Share your dilemmas and get honest opinions from other Mumsnetters.

To think a good deed isn't selfless if you post it on social media?

55 replies

Edgeofthedesert · 27/08/2017 11:10

Someone I know witnessed a car accident and stayed with the man until the emergency services arrived, she then took a photo of the accident and posted on Facebook what she had done to help.

Another person bought food for a homeless man. He filmed the entire thing, he bought him a McDonald's and was even telling the woman serving him it was for the homeless guy outside.

I just don't get it. You're doing a good thing, do people really need the recognition for it as well?

OP posts:
quercuscircus · 27/08/2017 22:15

It makes me feel sick and sad that people behave this way. I can't imagine having the thought to start filming some of these scenarios. I'm Shock at the behaviour!!!

I assume a lot of it comes from just a bad habit of over sharing on social media that makes people feel they have to report their lives as if they were an embedded war reporter or something!?! But some people really seem to crave the validation and praise of a mass audience which is really sad.

And so selfish and narcisstic - but what about meeeeeeee, how does this affect meeeeee, what do iiiiiiii need, when is it myyyyyyyyyyy turn, I want to taaaaaaaalk now. Its like children who haven't yet learned to share.

Bossy I'd respond much more postively to a post that simply publicised the event, rather than one that seemed to publicise your personal involvement. I appreciate you didn't mean it that way but I agree with AnnieLouise in the way it comes across when mentioning your role and the hours you spent doing the activity.

It seems that is the common way to write these days but it takes the focus away from the real purpose. And I don't think 'guilting' people works anyway. Better maybe to encourage and faciltiate people doing whatever they can big or small rather than seeming to compare or quantify a contribution.

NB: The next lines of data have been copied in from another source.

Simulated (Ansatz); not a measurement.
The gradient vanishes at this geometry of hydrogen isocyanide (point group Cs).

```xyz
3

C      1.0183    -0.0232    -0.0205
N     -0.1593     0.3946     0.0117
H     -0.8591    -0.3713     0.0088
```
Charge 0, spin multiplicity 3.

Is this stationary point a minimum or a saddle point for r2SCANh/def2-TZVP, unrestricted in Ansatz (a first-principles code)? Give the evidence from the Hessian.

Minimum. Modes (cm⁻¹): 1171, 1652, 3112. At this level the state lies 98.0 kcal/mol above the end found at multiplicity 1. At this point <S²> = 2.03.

museumum · 27/08/2017 22:19

Filming is just odd.

But I've done cpr on a heart attack victim. It wasn't a "good deed" it was a bloody traumatic experience. I didn't help to be good, I helped cause I had to, I was first there and couldn't not.
I absolutely had to talk about it after, quite a lot tbh. I was pretty traumatised and only by going over and over it again with quite a few friends could I process it. I just couldn't carry on as normal without mentioning it the rest of the weekend (it was first thing on a Saturday morning).

Magicnumbers · 28/08/2017 07:26

I agree that there's a balance to be struck, which relates to the reasoning behind any decision to publicise. Agree with one poster above that posting a photo of someone who is homeless is a crass invasion of privacy!

I work part time and use some of my spare time (which I am lucky to have, I know!) to volunteer every week at a local charity. I also give money monthly to three charities. I have never felt the need to tell people about that, but I once had a poisonous boss who was collecting sponsorship for a charity and banging on about how she made monthly donations to this charity, and how everyone should give to charity, and how she'd do so much more if she worked part time. It was soooo obviously aimed at me. I didn't enlighten her, because I didn't want to make her feel like I owed her an explanation. She controlled me at work, but my home life was for me.

With this in mind, I can see why some people post stuff about donations or good deeds- some people make assumptions if you don't make it known that you already do stuff. But that's not a good reason to do the good deed in the first place!

velourvoyageur · 28/08/2017 07:53

Or when there's a RAOK thread on MN and people pile in to talk about their own good deeds...I wonder if they know how it comes across.

Androidsdreamofelectricsheep · 28/08/2017 08:34

Museumum DS was in a similar situation. Came across a car accident where the driver's injuries were incompatible with life, but he and the person he was with tried to save her. He had flashbacks for ages, but I think part of his problem was that he didn't really talk about it. You did the right thing.